The Show HBO is Paying Bomani Jones Millions for Had Ratings So Low They Can't be Measured
This is a clip from Episode 2 of Bomani Jones' new HBO show Game Theory. It would appear they're going for a sports version of John Oliver's Last Week Tonight, judging by the smattering of audience laughter after such zingers as, "Look, just because there was some crypto in the Super Bowl doesn't mean you can call it 'The Crypto Bowl.' Just like we can't call the upcoming World Cup 'The Slave Cup.'" And by the fact they put the premiere episode on right after LWT, hoping to capture the same audience as Oliver, which is the highest rated show on the network.

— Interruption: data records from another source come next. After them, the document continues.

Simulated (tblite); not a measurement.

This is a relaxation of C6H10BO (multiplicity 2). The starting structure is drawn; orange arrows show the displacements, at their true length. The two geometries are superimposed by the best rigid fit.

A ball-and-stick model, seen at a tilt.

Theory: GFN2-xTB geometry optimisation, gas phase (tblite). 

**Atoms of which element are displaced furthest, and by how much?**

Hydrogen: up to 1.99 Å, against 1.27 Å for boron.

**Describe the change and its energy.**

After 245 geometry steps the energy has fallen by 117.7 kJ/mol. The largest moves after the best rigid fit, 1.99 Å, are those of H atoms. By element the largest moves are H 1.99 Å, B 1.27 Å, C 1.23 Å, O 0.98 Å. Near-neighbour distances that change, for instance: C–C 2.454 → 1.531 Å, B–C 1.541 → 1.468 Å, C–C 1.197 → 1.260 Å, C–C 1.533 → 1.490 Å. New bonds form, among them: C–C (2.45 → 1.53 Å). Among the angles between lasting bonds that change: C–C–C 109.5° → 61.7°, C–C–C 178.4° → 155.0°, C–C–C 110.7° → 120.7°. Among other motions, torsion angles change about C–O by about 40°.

Yeah, about that. If you didn't catch either episode so far, you're in good company.
Source - Bomani Jones debuted last week to just 153,000 viewers, losing a stunning 80% of [Last Week Tonight's] viewership. ...
How many viewers watched episode 2? We don’t exactly know because the number was so low that it failed to chart.
See, only the top 150 daily cable programs make the chart, as advertisers view programs outside the margin as completely irrelevant, a scratch. In other words, the cable industry doesn’t consider Bomani Jones’ new show worth mentioning. His ratings are that bad.
On Sunday, a day most cable channels don’t air original programming, Jones in primetime lost to a 2 am airing of “PAID PROGRAMMING.” It’s unclear what “JUGADA, LA LF SUN” is, yet its 0.02 rating and 66,000 viewers still charted, while Jones didn’t.
It turns out, even a 1:01 pm re-air of cornhole on ESPN2 is more popular than Jones’ new program. The random cornhole showing managed a 0.02 and 55,000 viewers.
To expand upon that list, among the shows in the 140s was The Weather Channel's Weekend Recharge and an MLB Network Spring Training Game between the Braves and the Mets. A show that's been invested in as heavily as Game Theory should draw more numbers than that accidentally. Just from people who were lulled to sleep on the couch by John Oliver's soothing British accent or who left the screen on while checking their phone on the toilet. Which means the public is intentionally, definitively, aggressively, specifically turning Jones off.
I mean, to further put those numbers into perspective, back in 2016 - so six fewer years into the decline of basic and premium cable at the hands of the streaming services - HBO poleaxed Bill Simmons' show after one season due to a paltry viewership hovering around 200,000 per episode. Jones is drawing a quarter of that. At best.
Who knows, maybe Game Theory will find its audience. Shows like Cheers and The Office were in danger of getting canceled in their first seasons, and look what happened to them. But it better happen immediately. When the public prefers a paid advertisement about a vitamin supplement or rotisserie oven or whatever on CNBC to an ESPN veteran talking about cryptocurrency with Joe Montana and Cris Carter, you're already on borrowed time.
Let's just hope the few Jones' fans who were watching have come around on PFT after all these years.